I've been in development for 30+ years, and was QA for about 15 of that (also QA manager, and director of engineering, hiring both QA and developers.)
If you can get a QA job -- if you have tenacity, attention to detail, and can reliably show up for work -- then, yes, it's a fairly "easy" way to get a foot in the door.
However, do NOT fall for the romantic notion that game-tester means you "play games all day long." In fact, many people who become game-testers find that they come to really hate playing games in their spare time, as it "feels too much like work." In game testing, you may be asked to do things like
Play the same level 800 times until you can figure out the exact steps needed to make it mis-behave like it seems to about 1-in-50 times.
Skip all the cool parts of game-X and play this boring side-quest that nobody will ever do, because we need someone to test it.

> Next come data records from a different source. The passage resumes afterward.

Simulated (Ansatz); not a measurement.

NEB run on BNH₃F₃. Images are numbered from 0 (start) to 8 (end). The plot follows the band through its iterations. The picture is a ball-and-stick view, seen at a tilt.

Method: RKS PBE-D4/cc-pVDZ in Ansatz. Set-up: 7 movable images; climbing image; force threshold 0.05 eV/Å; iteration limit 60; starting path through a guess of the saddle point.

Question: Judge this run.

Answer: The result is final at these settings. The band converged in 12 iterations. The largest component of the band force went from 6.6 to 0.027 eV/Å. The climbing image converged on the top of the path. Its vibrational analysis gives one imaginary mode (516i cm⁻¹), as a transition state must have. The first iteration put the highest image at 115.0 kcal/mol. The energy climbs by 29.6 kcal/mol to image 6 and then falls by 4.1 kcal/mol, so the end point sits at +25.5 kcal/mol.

Write-up your findings in excruciating detail, such that someone else can step-through your instructions and see exactly what you saw, but without asking anyone any questions -- they have to be able to do it from just your written instructions.
Also, you need to be passionate, but without too much ego. That is, you have to care enough to want to make things better, but ok with frequent shooting-down of your ideas for improvement, and not let it drive you bonkers.
Back to your original question: what makes being software-QA (games or otherwise) an easy entry-level position is that the skill-set is something that anyone can develop, and doesn't require a lot of schooling. As above, tenacity, attention to detail and reliability are more important than many technical skills.
It's also a good growth position. It's easy for a motivated person to go from "entry level QA" to "lead tester" in just a couple of years, and promotion opportunities are many.
While it CAN lead to a development position, typically QA and developer skill sets are very different.
It's also a lot of hard, frustrating work. It is NOT "playing games all day long"! Some folks love it, some folks leave to do something more enjoyable, like flipping burgers. The difference lies with the individual more than with the job.
Btw, if you want to beef up your resume for an entry-level game-tester position, volunteer to do some beta-testing for games online, and learn how to write a decent bug report. (You can Google this. A good report is not "paladins suck" or "the space orb needs nerfed." Find out what it means to write a good bug report and then go out and write some. When you go to a job interview, take along 2-3 of your best to show, and explain that you have no professional training, but that this is what you were able to learn on your own. That's valuable skills, right there.